RFC: Introduce automatic formatting of Python code

Relatively recently in TVM’s development we introduced the use of clang-format to all of our C++ code. Overall I think this has been a huge win and makes it much simpler to maintain consistent style across the code base and reduces the amount of time spent fighting the linter in CI.

I propose that we adopt a Python formatting tool such as Black to the code base such that we no longer have to spend cycles manually formatting code. Futhermore there are many parts of the code base, such as tests in which the linter is currently disabled due the painful need to maintain style in those files.

If we adopt an automatic formatter I propose we more aggressively turn on linting and by extension auto-formatting for those parts of the code base as well.

9 Likes

Agreed, 100%. I’ve been using a yapf configuration file I got from @comaniac, but I’m happy to standardize.

I’m expecting this for a long while so thanks for bringing up! I used yapf is just because I know this package. It’s fine to use Black or autopep8 after a brief investigation.

+1 for using Black as a global formatter.

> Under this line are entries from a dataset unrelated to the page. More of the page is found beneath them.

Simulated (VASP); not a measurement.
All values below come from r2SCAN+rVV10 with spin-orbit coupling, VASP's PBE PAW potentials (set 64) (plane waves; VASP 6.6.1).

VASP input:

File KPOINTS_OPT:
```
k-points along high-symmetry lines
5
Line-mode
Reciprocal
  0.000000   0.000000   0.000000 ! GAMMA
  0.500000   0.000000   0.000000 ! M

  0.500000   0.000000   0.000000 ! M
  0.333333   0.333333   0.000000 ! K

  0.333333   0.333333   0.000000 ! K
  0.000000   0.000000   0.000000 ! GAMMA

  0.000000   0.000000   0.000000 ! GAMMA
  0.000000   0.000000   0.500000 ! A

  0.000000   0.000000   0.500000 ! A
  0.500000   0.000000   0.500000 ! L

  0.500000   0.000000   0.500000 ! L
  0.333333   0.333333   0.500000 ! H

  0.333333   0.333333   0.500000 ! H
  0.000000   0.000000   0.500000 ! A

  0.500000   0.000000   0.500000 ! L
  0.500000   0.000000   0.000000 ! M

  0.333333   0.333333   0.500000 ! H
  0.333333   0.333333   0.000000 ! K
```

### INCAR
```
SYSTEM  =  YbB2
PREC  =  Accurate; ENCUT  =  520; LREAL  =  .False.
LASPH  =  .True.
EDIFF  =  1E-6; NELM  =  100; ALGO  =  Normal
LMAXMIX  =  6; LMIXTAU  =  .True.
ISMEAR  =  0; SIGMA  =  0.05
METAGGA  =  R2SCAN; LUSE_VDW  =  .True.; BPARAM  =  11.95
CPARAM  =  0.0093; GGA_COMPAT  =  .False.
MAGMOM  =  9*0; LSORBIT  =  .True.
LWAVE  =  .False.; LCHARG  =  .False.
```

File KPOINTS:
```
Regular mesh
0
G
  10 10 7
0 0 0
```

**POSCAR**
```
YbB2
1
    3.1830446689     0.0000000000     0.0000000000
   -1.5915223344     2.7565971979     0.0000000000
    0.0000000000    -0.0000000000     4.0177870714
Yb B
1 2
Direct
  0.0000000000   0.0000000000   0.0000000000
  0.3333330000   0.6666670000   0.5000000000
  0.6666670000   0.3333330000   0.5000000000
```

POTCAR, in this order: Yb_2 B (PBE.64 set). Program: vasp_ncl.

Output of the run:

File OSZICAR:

I know very few about Black so I did a quick investigation. The biggest difference is that yapf may have non-deterministic results in the same code; while Black guarantees the deterministic results.

In addition, although Black has much fewer options than yapf, looks like we can still customize the column width (Black sets the default to 88).

In summary, Black seems more suitable to play this role.

Reference:

One thing to note about black is it does not support partial formatting of files, so we cannot run in on the diffs of every PR. It would be probably be best if we run it over the whole codebase before/when it is enabled.

I think that’s indeed the must. We did it for C++ codes when enabling clang-format.

+1 it will be super nice!

Personally when using vscode, I use the black integration with “format on save” to make sure the code is formatted well. It will be great if we provide those tooling instructions in the documentation page as well.

It would be useful to comeup with something like git-clang-format(perhaps we could reuse some of the script that enables git-clang-format) to allow us to format only the files that are touched by the commit.

@tqchen Is your worry performance here? The reason we use Black on other code at Octo for example is that its push button on the entire code base like gofmt and rustfmt.

Yah, it was perf but perhaps it is a non-issue.

I was able to recreate a version of the script using black’s functionality see PR: https://github.com/apache/incubator-tvm/pull/6437.